Lithium-Ion Batteries (LIBs) power everything from smartphones to power tools and electric cars. Entire cities store power generated during the day, via solar panels, for use at night from large lithium battery arrays. One of the largest factories in the world, the Tesla Gigafactory, is devoted solely to manufacturing Lithium-Ion batteries.
An ability to recharge relatively rapidly and deliver a steady stream of electricity without overheating makes LIBs the workhorse of portable power. The batteries are so popular that there are fears of an upcoming lithium shortage.
There were several iterations of lithium batteries and the technology is still evolving.
John Goodenough, a professor of engineering at the University of Texas at Austin, is the primary inventor of the battery. Goodenough has an interesting history. He graduated summa cum laude in mathematics from Yale. After WWII, the army ordered him back to the US to attend graduate school in physics.
Goodenough spent his life in academia but, in the 1970s, decided to focus on batteries. Like many, he was angered by the OPEC-led energy crisis and also concerned about the smog and pollution internal combustion engines caused. A strong battery could power cars, he reasoned and switched his attention to battery technology.
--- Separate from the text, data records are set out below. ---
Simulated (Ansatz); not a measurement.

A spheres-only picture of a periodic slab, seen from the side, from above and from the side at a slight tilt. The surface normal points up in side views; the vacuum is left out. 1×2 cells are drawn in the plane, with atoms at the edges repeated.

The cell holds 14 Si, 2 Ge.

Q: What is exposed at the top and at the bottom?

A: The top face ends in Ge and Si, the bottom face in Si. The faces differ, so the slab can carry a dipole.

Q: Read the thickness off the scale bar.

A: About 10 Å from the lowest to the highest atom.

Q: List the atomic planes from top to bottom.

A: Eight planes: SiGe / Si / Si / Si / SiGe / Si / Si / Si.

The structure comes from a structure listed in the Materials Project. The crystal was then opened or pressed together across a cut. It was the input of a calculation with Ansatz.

Goodenough was 57 years old in 1980 when he invented the Lithium-Ion battery. Sony commercialized the technology and the new battery became a blockbuster. Despite the commercial success, Goodenough earned no royalties from his battery. However, there was a massive patent battle between various companies and people involved in creating and commercializing the battery.
In 2017, Goodenough, age 94, announced he has created a successor solid-state battery that lasts longer, holds more energy, is more environmentally friendly (it contains no cobalt), and is safer than his original battery. As of 2019, he is still alive and still working on building a better battery.